Let $G$ be a finite cyclic group. Prove that if $n$ is a divisor of $|G|$ then there exists an element of order $n$ in $G$.

Question

Let $G$ be a finite cyclic group. Prove that if $n$ is a divisor of $|G|$ then there exists an element of order $n$ in $G$. How many such elements are there?

My attempt:

Let $|G| = m$.

Since $n$ is a divisor of $|G| = m$ there exists some integer $k$ such that $\frac{m}{n} = k$. We want to show that there's an element $h \in G$ such that $h^n = e$.

Let $g \in G$ be the generator of this cyclic group.

$$g^{\frac{m}{n}} = h \Rightarrow g^m = h^n = e$$

For any $s < n$ we have $h^s = g^{s \frac{m}{n}} \neq e$ and therefore the order of the element $h$ is $n$.

My questions:

1. Is that reasoning correct?
2. How do I figure out how many such elements are there?

Answer 1

As an answer regarding the existence is already given, I will only answer your second question on how many such numbers exist. A number m in $\mathbb Z _n$ is of order $d$ if $gcd(n,m) = \frac n d$, for we want $m * k$ for a minimal $k$ to be 0 modulo n. From here we know that the number of such elements is $\varphi (\frac {n}{d})$, (where $\varphi(n)$ is the number of positive integers up to n that are relatively prime to n) as we want elements of the form $k * d$, where gcd(k,$\frac n d $) = 1.

Answer 2

Question: "Let G be a finite cyclic group. Prove that if n is a divisor of |G| then there exists an element of order n in G."

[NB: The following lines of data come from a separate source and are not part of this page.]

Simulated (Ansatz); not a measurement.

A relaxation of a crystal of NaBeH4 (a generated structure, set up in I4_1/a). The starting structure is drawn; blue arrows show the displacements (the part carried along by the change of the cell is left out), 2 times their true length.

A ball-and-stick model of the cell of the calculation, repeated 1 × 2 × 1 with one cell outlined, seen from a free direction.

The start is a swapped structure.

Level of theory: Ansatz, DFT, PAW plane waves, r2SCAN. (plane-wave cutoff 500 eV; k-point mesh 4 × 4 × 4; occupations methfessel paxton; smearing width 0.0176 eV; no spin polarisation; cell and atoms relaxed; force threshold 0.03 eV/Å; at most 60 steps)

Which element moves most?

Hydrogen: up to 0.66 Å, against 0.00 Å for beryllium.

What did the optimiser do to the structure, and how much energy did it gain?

Answer: Let $G:=\{e,g,g^2,..,g^{m-1} \}$ with $g^m=e$ hence $\#G=m$ and assume $m=kn$. Let $u:=g^k$. It follows $u^n=g^{nk}=g^{m}=e$ hence

$$H(n):=\{e,u,u^2,..,u^{n-1}\} \subseteq G$$

is a subgroup with $n$ elements. Hence for any integer $n$ dividing $\# G$ there is a subgroup $H(n) \subseteq G$ with $n$ elements.

Comment: "You didn't show that the order of u is actually n. – aschepler 2 hours ago"

Note: If $u^i=e$ for $i \leq n-1$ it follows $u^i=g^{ik}=e$ and $ik< m$, hence $g$ is not a generator of $G$. Hence $n$ is the smallest integer with $u^n=e$.